Datashape is a data layout language for array programming. It is designed to describe in-situ structured data without requiring transformation into a canonical form.
Similar to NumPy, datashape includes shape and dtype, but combined together in the type system.
Single named types in datashape are called unit types. They represent either a dtype like int32 or datetime, or a single dimension like var. Dimensions and a single dtype are composed together in a datashape type.

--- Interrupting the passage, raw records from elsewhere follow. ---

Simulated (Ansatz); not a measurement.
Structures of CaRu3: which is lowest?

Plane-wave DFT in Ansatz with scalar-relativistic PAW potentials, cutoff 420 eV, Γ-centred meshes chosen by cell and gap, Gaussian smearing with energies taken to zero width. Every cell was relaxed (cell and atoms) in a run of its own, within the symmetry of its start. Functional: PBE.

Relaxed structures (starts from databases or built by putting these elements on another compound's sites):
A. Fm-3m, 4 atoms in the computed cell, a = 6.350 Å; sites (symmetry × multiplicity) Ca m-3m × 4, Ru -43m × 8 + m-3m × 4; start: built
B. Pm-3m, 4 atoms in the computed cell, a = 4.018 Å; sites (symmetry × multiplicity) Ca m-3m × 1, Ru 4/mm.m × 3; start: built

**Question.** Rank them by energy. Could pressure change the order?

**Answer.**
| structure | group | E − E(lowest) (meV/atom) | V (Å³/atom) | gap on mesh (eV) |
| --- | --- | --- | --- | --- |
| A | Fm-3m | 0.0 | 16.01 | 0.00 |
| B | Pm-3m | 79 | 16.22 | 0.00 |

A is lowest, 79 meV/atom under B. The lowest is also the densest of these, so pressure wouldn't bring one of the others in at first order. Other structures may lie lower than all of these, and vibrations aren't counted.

DataShape includes a variety of dtypes corresponding to C/C++ types, similar to NumPy.
Bit type | Description |
---|---|
bool | Boolean (True or False) stored as a byte |
int8 | Byte (-128 to 127) |
int16 | Two’s Complement Integer (-32768 to 32767) |
int32 | Two’s Complement Integer (-2147483648 to 2147483647) |
int64 | Two’s Complement Integer (-9223372036854775808 to 9223372036854775807) |
uint8 | Unsigned integer (0 to 255) |
uint16 | Unsigned integer (0 to 65535) |
uint32 | Unsigned integer (0 to 4294967295) |
uint64 | Unsigned integer (0 to 18446744073709551615) |
float16 | Half precision float: sign bit, 5 bits exponent, 10 bits mantissa |
float32 | Single precision float: sign bit, 8 bits exponent, 23 bits mantissa |
float64 | Double precision float: sign bit, 11 bits exponent, 52 bits mantissa |
complex[float32] | Complex number, represented by two 32-bit floats (real and imaginary components) |
complex[float64] | omplex number, represented by two 64-bit floats (real and imaginary components) |
Additionally, there are types which are not fully specified at the bit/byte level.
Bit type | Description |
---|---|
string | Variable length Unicode string. |
bytes | Variable length arrays of bytes. |
json | Variable length Unicode string which contains JSON. |
date | Dates in the proleptic Gregorian calendar. |
time | Times not attached to a date. |
datetime | Points in time, combination of date and time. |
units | Associates physical units with numerical values. |
Many python types can be mapped to datashape types:
Python type | Datashape |
---|---|
int | int32 |
bool | bool |
float | float64 |
complex | complex[float64] |
str | string |
unicode | string |
datetime.date | date |
datetime.time | time |
datetime.datetime | datetime or datetime[tz=’<timezone>’] |
datetime.timedelta | units[‘microsecond’, int64] |
bytes | bytes |
bytearray | bytes |
buffer | bytes |
To Blaze, all strings are sequences of unicode code points, following in the footsteps of Python 3. The default Blaze string atom, simply called “string”, is a variable-length string which can contain any unicode values. There is also a fixed-size variant compatible with NumPy’s strings, like string[16, "ascii"].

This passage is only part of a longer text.